Why ‘Game of Thrones’ is actually dangerous for China’s rulers
* BY ISHAAN THAROOR

So it turns out the Chinese state TV's recent broadcast of "Game of
Thrones" was an edited mess, according to disgruntled netizens quoted by
the South China Morning Post. The censors, it appears, hacked away at the
show's notorious gore and sex. Here's the SCMP:

"I estimate that they cut about twenty minutes," one disgruntled Weibo
commentator wrote after the first episode re-aired on Sunday. "The story
feels discontinuous… [When they began re-airing it], my first reaction was
'This can’t be!' Then my second reaction was, 'My God, what a mess.'"

"So they've cut about a quarter of all the fight scenes, then a quarter of
the nude scenes," another netizen quipped. "I guess that's okay if all you
want to watch is a medieval European castle documentary."

But "Game of Thrones" is not just a "medieval European castle
documentary." Nor is the HBO drama beloved around the world purely for its
frequent battles and orgies. Beyond its ice zombies and shrieking dragons,
the show offers an engrossing meditation on political power and personal
loyalties, drawn sometimes from real historical events and suffused with
real lessons for nations and governments. Indeed, if China's censors
watched more closely, they could find other reasons to keep on cutting.

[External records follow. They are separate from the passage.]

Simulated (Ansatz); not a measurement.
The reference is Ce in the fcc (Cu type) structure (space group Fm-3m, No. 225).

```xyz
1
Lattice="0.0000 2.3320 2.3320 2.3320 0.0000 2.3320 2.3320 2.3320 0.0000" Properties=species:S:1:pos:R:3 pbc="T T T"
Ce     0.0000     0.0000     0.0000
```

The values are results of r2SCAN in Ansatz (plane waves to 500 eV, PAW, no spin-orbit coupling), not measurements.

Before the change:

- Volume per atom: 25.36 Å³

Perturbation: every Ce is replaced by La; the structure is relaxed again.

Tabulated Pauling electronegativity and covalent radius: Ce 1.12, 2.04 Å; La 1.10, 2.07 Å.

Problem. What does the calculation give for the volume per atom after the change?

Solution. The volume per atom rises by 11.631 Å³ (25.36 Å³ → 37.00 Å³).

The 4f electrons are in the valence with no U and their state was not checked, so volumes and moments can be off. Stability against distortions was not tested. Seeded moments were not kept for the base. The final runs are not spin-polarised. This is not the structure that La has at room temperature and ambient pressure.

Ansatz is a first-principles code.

The myth of the unified, centralized state

For a country of its size, China can tell a particularly strong narrative
of political unity. Generations of rulers in Beijing have linked their
legitimacy and right to govern to a shared past, stretching back thousands
of years -- maintained, even, by a continued tradition of imperial exams
-- into realms of myth. In one view, the ruling Communist Party is just
another dynasty, dependent on the aura of this linked history. To prove
its claims over the South China Sea, Beijing still points to the maps of
Ming dynasty navigators. To stress its sovereignty over the far-western
regions of Tibet and Xinjiang, both home to restive populations, Beijing
invokes the legacy of the Qing dynasty's conquests.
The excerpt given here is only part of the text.